Expand description
§Yekdast: A Configurable Persian Text Normalizer
yekdast is a comprehensive Rust library for normalizing and standardizing Persian (Farsi) text.
It transforms inconsistent text into a clean, uniform format, making it ideal for preprocessing
text for analysis, display, or storage. It includes advanced features like smart ZWNJ insertion,
slang normalization, and user-defined custom replacement rules.
§Features
- Unification of Arabic characters (e.g., ي, ك) to their Persian counterparts (ی, ک).

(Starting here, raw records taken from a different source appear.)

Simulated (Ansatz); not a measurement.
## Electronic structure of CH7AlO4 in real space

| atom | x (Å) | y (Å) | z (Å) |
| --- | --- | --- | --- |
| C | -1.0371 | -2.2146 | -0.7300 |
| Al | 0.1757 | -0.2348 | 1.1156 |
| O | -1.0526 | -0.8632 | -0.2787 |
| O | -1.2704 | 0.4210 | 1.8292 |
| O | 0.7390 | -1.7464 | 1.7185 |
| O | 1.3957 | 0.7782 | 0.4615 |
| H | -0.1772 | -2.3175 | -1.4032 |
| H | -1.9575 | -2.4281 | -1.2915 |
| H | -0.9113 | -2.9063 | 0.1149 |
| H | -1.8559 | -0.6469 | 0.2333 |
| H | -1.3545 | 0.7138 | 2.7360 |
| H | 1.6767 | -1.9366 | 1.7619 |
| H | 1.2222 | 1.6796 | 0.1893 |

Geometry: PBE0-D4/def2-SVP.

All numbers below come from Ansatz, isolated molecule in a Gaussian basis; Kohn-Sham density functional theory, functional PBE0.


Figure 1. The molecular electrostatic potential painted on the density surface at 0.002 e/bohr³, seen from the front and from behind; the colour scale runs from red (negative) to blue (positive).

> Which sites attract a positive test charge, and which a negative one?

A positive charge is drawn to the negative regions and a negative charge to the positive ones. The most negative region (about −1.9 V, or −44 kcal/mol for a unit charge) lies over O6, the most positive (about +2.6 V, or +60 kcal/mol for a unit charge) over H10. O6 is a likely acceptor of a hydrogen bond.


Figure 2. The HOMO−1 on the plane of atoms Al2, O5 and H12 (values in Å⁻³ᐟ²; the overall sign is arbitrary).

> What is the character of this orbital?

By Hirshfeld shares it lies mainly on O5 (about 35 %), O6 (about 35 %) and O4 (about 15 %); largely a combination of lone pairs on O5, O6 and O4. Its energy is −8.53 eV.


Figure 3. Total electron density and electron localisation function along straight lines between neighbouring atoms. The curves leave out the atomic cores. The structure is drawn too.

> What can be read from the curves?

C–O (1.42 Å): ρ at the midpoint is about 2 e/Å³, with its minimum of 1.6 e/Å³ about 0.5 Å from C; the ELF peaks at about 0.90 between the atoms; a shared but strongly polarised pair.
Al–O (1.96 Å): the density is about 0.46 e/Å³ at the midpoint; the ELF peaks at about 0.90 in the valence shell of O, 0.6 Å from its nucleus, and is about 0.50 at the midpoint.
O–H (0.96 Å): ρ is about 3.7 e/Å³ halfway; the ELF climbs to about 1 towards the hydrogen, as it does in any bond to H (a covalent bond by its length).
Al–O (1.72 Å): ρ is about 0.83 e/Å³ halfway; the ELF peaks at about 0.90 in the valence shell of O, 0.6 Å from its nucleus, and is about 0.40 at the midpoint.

- Digit normalization (convert between Persian, Arabic, and Latin numerals).
- Punctuation normalization (e.g., converting ,to،).
- Smart Zero-Width Non-Joiner (ZWNJ) insertion for prefixes, suffixes, and user-defined compound words.
- User-configurable dictionaries for slang-to-formal conversion.
- User-configurable custom replacement rules.
- Whitespace cleanup, including squeezing multiple spaces and trimming.
- Automatic protection for URLs, email addresses, and code blocks.
Structs§
- NormalizeOptions 
- A comprehensive set of options to control the text normalization process.
Enums§
- DigitPolicy 
- Defines the policy for handling digits during normalization.
- PunctPolicy 
- Defines the policy for handling punctuation marks.
- UnicodeForm 
- Defines the Unicode normalization form to be applied.
- ZwnjPolicy 
- Defines the policy for applying the Zero-Width Non-Joiner (ZWNJ / nim-fāseleh).
Functions§
- normalize_text 
- Normalizes a given string based on the provided options.